Please email Katherine Lato or Erica Snider for any corrections or additions to these notes.

January 30, 2024

The January 2024 LArSoft Offline Leads status update was handled via email and a google document. 

LArSoft – Erica Snider

  • Work is proceeding to accelerate DUNE physics processing using GPUs for select LArSoft algorithms, starting with the PDFastSimPAR module. The plan is to first  optimize serial execution, then parallelize on CPUs, and if needed to achieve performance goals, parallelize on GPUs. There will be update reports at both LArSoft Coordination Meeting and within DUNE FD reco group this month.
  • A new machine learning algorithm, NuGraph2, is available within LArSoft. The algorithm performs hit classification and clustering using a GNN, and is being developed for use in MicroBooNE, and will be used in ICARUS later. Details were discussed at the Dec 12 LCM. Documentation on the algorithm and how to use it will be posted to LArSoft.org in coming weeks. 
  • A Spack build of LArSoft became available last month. SciSoft is planning to provide a tutorial on how to build experiment code under Spack using this new release. Experiments wishing to participate will need to use machines under AL9 to run the builds.
  • Geometry re-factoring:  working on completing documentation, the last step needed prior to releasing it as a LArSoft v10 release candidate for experiment validation.

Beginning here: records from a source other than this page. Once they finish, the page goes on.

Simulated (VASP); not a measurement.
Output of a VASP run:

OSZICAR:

DUNE – Heidi Schellman, Tingjun Yang, Tom Junk

DUNE will start work this period on the Spack migration now that the LArSoft Spack build was made available.  We have already been in contact with Steve White, Marc Mengel, Patrick Gartung and Kyle Knoepfel on the subject.  We will need to keep SL7 build nodes and interactive nodes as long as possible – there have been proposals to shut them down in March but we would like them longer.  We also are attending the container task force meetings and have a container that works for builds and will test the current worker node container again.

LArSoft comment:  The project pushed back on the original March 20 suggestion, and SCF Dept Head agreed to allow at least some build nodes to remain up beyond that date. A suggested compromise shutdown date is mid-May. LArSoft (tentatively) responded that this would be acceptable. EOL is end of June.

ICARUS – Daniele Gibin, Tracy Usher

No Report

LArIAT – Jonathan Asaadi

No Report

MicroBooNE – Herbert Greenlee

No Report

SBND – Andrzej Szelc

No Report

SBN Data/InfrastructureSteven J. Gardiner, Giuseppe B. Cerati

No Report

Please email Katherine Lato or Erica Snider for any corrections or additions to these notes.

November 15, 2023

LArSoft Offline Leads 11/15/23 Meeting

Attendees: Herb Greenlee, Tom Junk, Will Foreman, Giuseppi Cerati, Erica Snider, Katherine Lato

At the meeting, we went over the draft of the 2024 work plan for LArSoft. 

Number one priority continues to be multi-threading and High Performance Computing (HPC) with several people working on this in 2024. Notably, SciSoft has effort available to make algorithms run on GPUs. Requirement is that they be relatively slow, in LArSoft, and amenable to acceleration with a GPU. There was a follow-on question about GPU as a service. This is described at: https://larsoft.org/using-gpu-as-a-service-in-larsoft/. SciSoft believes this is ready to run at scale, so just need to work out the logistics of spinning up the GPU server somewhere.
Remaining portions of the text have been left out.